Sunday, October 18, 2009

How Private can Electronic Information Ever Be?

This article is yet another article that is discussing how a university researcher took some de-identified data, netflix in this case, and claim they have re-identified some of the customers.
By comparing the film preferences of some anonymous Netflix customers with personal profiles on imdb.com, the Internet movie database, the researchers said they easily re-identified some people because they had posted their e-mail addresses or other distinguishing information online. More
Their claim is only that they were able to identify some of the customers, customers who had them-selves posted public reviews of the movies they watched. Thus I am not sure this is really a good example of re-identification as the customer had already identified them-selves.
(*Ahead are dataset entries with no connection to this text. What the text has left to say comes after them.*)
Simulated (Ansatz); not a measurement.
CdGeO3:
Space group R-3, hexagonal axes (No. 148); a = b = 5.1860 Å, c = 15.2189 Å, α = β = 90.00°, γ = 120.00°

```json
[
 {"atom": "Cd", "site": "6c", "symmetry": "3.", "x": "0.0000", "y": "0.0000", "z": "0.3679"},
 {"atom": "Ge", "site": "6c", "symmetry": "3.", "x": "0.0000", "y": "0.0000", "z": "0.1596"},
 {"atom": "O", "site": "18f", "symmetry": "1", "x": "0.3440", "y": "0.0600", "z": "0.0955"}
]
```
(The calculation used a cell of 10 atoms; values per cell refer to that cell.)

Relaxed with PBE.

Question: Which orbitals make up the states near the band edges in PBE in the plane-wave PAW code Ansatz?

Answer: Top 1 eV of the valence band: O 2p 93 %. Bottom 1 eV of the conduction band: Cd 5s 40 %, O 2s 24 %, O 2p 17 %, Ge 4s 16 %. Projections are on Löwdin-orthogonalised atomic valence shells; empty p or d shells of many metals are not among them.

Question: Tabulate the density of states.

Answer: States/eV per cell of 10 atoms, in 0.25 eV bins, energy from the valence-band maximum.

But it does point out that de-identified data can sometimes be re-identified with some effort, something I have already blogged about De-Identification is highly contextual. Thus any de-identified data set must still be considered sensitive, it is just less sensitive than it was before. How much effort it takes is dependent on how much data is left in the data set, and how public the individuals of interest are.

The tie to healthcare is that this article then draws a line between movies-watched to health-information, and some of the typical discussions around the sale of de-identified health-information.  There is some discussion of this, but it is clear this section of the article was intended to be google friendly, making sure they used every keyword they could come up with. The article even concludes with a quote from Deborah Peel, a rather interesting point that there is a lack of laws against the act of re-identification. It might be useful to have a law like this.